Writing Irish History

A medieval member of the Mhuintir Luinigh is featured in an on-line exhibition sponsored by the Irish Franciscans, the Royal Irish Academy, Trinity College Dublin and University College Dublin. Ruaidhrí Ó Luinín (Rory O’Lunney) of Innismore (Great Island) in Loch Erne in County Fermanagh, was the principal seanchaidh (historian and scribe) of Annála Uladh (the Annals of Ulster). This medieval chronicle, one of the regional Irish annals, covers events that occurred in the northern half of Ireland between the years 431 and 1504 AD.  They record the deaths of important churchmen, the reigns of kings and other significant persons and events. Pages from Ruaidhrí Ó Luinín’s original handwritten manuscript are on display at Dublin in the Trinity College Library, and are one of Ireland’s greatest historical treasures.

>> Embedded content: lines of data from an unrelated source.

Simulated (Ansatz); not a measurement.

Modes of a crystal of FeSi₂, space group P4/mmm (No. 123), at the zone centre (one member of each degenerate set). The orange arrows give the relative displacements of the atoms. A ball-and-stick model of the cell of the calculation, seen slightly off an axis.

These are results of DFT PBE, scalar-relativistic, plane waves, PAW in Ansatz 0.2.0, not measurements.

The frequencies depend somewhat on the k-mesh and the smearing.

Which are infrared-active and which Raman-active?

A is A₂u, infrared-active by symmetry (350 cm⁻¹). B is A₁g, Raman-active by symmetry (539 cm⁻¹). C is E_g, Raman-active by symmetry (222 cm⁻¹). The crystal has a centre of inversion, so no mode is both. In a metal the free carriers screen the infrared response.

Some scholars believe that Ruaidhrí Ó Luinín’s beautiful script (shown above) inspired J.R.R. Tolkien’s “Elvish” caligraphy in his Lord of the Rings novels.

Ruaidhrí Ó Luinín, who died in 1528, was a member of a famous learned family, the hereditary historians to The Maguire’s of Fermanagh. Historians like Ruaidhrí Ó Luinín were members of the courts of the medieval Irish aristocracy. They sustained important schools of learning, were the hereditary keepers of medieval churches and lands, and possessed extensive lands and other wealth in their own right as a consequence of their profession and the nobility that it conferred.

Practitioner of seanchas, like Ruaidhrí Ó Luinín, were known as a seanchaidh (professional historian), and continued many of the scholarly roles once performed by the druidic poets of pre-Christian Ireland.  Briefly defined, seanchas was the narrative memory of Irish history, as preserved and written from the early medieval period of Ireland. Seanchas recorded the many important traditions of the Irish, their origins and genealogies and their leaders and political landscape.